Michael Kors has changed its tune on wholesale retail.
Two years after CEO John Idol announced the brand would be reducing the amount of inventory it shipped to its retail partners and opting out of broad retailer promotional events, wholesale performance is turning around. The brand’s now-lightened inventory load at department stores like Macy’s and Nordstrom is selling out, frequently at full price, which has led to the brand shifting its seasonal shipment schedule to supply its partners with enough stock to meet demand.
The progress is reflected in the numbers: In the Michael Kors Holdings Limited first-quarter earnings for its financial 2019, wholesale revenue increased 19 percent, to $363 million. In August 2016, when the wholesale backlash began, wholesale revenue had dipped by 7 percent.
“Our full-price sell through has gotten better. We’ve controlled promotional cadence, and that trend feels good. The declines we saw previously are becoming mitigated, and we’re seeing reorders,” said Idol during the Wednesday earnings call with investors. “Wholesale feels good to us. Our desire was to have more scarcity of product to create more desirability, and that usually takes a year and a half or more to take hold, but we got there quicker in North America than we anticipated.”
In North America, Michael Kors reduced wholesale inventory shipments by 10 percent, and by a “high double-digit” amount in Europe, according to Idol. It stopped accepting coupons for brand purchases at department stores, in addition to pulling out of promotional events. Near-constant promotions prompted by dwindling department store foot traffic had diluted the brand’s worth, Idol said at the 2016 low point. The accessories category was at the core of the turnaround, with handbag promotions hitting their peak. As that’s been resolved, Idol said, there’s been a “brand halo” residual effect, with footwear and apparel sales increasing as the brand’s positioning improved. The only category to decline in sales was watches.

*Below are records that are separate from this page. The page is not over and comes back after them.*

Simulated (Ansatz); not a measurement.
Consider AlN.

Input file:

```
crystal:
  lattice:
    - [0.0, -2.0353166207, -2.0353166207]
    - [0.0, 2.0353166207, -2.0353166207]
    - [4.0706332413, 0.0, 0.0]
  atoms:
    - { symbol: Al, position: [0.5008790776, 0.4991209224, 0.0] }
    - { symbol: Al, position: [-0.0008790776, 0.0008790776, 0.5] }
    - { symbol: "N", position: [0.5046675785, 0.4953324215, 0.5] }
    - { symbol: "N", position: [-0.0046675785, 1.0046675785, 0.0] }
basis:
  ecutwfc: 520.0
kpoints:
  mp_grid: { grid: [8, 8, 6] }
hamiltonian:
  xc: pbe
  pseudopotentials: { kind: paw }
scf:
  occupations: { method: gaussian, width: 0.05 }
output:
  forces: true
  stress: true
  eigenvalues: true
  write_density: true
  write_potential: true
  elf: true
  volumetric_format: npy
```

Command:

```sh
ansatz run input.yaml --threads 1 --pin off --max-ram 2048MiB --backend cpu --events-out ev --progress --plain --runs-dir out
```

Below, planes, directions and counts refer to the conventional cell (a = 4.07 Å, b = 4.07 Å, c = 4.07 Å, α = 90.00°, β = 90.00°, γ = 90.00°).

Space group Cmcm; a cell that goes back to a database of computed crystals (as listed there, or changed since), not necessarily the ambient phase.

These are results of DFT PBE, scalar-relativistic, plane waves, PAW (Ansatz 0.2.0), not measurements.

The move was part of a broader shift in fashion that saw other similarly positioned brands like Coach and Kate Space shrinking back from wholesale retail to favor direct sales. Even brands at luxury’s highest echelons are moving to a direct-retail strategy: Gucci wants wholesale revenue to diminish to less than 10 percent of the brand’s overall sales. In brands’ owned stores and e-commerce channels, not only do they have control over customer data capturing, storytelling and marketing efforts, and pricing and promotions, but also over merchandising and inventory display. Department stores today, on the other hand, are competing on curation, meaning they’ll edit down collections.
“Department stores, for a lot of today’s customers, have too much inventory,” said Jane Halli, a retail analyst at her firm Jane Halli and Associates and a former buyer. “All of them need to edit their assortment — it’s the only way to differentiate themselves at this point.”
As Michael Kors sees its wholesale business right ship, both in stores and online, its direct retail channels are slower-growing, up 3 percent to $640 million for the quarter. (Michael Kors doesn’t break out e-commerce revenue from in-store revenue.) To improve direct sales, as part of its ongoing Runway 2020 restructuring plan, the brand has been investing in store renovations that include a new inventory strategy, a VIP loyalty program and limited-edition capsule collection drops between main fashion seasons. In the renovated stores, Idol said, there’s been tangible progress. After expanding the categories and products carried in stores, and adding newness more often, customers are making repeat purchases and spending more per visit overall.
“The days where you could only have basic products in your store are over. She wants novelty, innovation and differentiation,” said Idol. “We are ahead of where I thought we would be.”
The company is looking to its two luxury plays, footwear brand Jimmy Choo and Michael Kors Collection, to drive more customers directly to the brand. Idol said there’s an opportunity to open Collection stores in the future, and Jimmy Choo, which exceeded results expectations and accounted for $172 million in revenue for the quarter, hasn’t faced similar brand damage to Michael Kors.
“We were candid. We said that we didn’t think our product innovation and some of our new launches were compelling enough for the consumers that it created desirability,” said Idol. “We feel much better about where we are now.”